"Shop Girl", Kensington, London, 1906. Photographed by Edward Linley Sambourne. Via
“Jane took a pride and joy in her collars; and Lily ironed them secretly and carefully for her.”
Jane is the heroine of Dorothy Whipple’s High Wages. This novel was published in 1930, but set around the First World War, making Jane another interpretation of that well-known early twentieth century type: the shop girl. But unlike many of her fictional counterparts, Jane is going to work hard, rather than relying on her looks to capture a fictional husband. Surviving on a low wage, Jane knows it is details such as collars that matter.

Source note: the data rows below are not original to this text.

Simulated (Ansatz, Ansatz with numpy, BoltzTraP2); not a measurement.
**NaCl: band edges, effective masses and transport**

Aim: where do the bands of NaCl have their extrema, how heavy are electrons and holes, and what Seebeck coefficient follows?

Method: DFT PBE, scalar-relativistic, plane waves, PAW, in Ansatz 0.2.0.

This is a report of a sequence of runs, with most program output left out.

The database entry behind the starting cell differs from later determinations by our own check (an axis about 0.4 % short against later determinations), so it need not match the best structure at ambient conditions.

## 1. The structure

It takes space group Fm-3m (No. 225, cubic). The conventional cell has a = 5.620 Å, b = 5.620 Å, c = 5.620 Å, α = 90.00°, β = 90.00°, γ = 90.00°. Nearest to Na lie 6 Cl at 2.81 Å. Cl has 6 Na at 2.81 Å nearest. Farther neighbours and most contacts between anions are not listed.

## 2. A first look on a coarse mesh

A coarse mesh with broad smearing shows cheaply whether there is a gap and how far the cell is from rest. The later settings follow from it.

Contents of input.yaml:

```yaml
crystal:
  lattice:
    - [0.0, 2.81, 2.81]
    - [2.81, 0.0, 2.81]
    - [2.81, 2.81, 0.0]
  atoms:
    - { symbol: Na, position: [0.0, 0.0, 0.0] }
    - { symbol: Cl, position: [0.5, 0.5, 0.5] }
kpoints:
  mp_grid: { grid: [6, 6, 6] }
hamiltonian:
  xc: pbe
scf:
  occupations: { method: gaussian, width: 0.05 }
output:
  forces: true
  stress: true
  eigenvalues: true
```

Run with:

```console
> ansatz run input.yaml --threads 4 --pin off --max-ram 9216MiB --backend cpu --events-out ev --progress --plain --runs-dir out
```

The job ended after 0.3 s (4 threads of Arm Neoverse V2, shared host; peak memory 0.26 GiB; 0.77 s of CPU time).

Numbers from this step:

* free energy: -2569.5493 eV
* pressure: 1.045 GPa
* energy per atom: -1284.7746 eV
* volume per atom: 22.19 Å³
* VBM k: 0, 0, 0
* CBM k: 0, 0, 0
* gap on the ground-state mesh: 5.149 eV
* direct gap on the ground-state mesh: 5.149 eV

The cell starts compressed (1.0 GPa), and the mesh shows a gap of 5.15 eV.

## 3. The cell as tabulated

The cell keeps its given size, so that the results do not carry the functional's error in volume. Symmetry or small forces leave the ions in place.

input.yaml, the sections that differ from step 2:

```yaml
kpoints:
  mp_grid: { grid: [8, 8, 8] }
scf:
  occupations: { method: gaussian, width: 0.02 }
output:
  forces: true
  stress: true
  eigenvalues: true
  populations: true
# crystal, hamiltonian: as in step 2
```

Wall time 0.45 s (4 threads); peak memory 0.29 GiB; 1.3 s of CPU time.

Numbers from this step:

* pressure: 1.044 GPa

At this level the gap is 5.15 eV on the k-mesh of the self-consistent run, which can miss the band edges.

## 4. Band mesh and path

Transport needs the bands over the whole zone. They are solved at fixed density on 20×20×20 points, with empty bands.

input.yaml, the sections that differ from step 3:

Her later, real life successor is the 23-year-old typist from Liverpool, quoted in Catherine Horwood's Keeping Up Appearances, who in 1939 has also learnt that the collar is a quick fix for smart and economical dressing. She says, “it's always a source of amusement to me to watch the reaction of the men in the office if I wear an old dress coupled with a white collar. They don't notice the dress - the collar does the trick! Give me a white collar!”
Types of collar, Harper's Bazar, 1872. Via
But the collar isn’t just the concern of the younger working woman too: just think of Nora Ephron meeting with her female peers and discovering they’re all wearing more age-friendly turtlenecks or Mandarin collars, as she notes in the piece that her book the name I Feel Bad About My Neck. On Women’s Hour last week Celia Birtwell was praising the collar as a pretty detail for the older woman’s daily uniform.
Christian Dior was well aware of the transformative affair of a good collar. He counselled: “If you want to look young you will choose a crisp material too - like piqué. If you want to look sweet you will select a fine piece of lace.”
Collar styles, as illustrated in Christian Dior's Little Dictionary of Fashion.
Collars, as a fashion accessory, are back perhaps because it’s such an easy way to add a touch of prettiness to a basic T-shirt or sweater (again, nothing new: my Practical Home Knitting book – written at the height of Make Do and Mend – advises: “wear little pique collars with the classic jerseys and transform them into the smartest French models.”). I wrote about a selection for Domestic Sluttery here – I especially love the Cleo Ferrin Mercury trapeze design. What’s more, the dickey seems to be making a mini comeback too, under a variety of different names: take a look at Mr Start, or this one from Cos. Perhaps tellingly the rationale given to them this time around is about not adding bulk to your figure, rather than reasons of economy.
Deciding on what collar to wear is not without its potential pitfall. Dior cautions in the Little Dictionary of Fashion: “The famous 'little white collar' is, of course, very nice and youthful; but don't use it too much because it may sometimes look cheap.” And he continues with a golden rule – one that Jane already obediently obeys – “never wear a white collar twice - it must be spotless.”
Who knew a simple collar could carry so many different connotations? As Janey Ironside wrote in her Fashion Alphabet (and quoted in this blog post about the Peter Pan collar), “Only hats, when they are in fashion, can do as much to help a woman or to kill her looks.”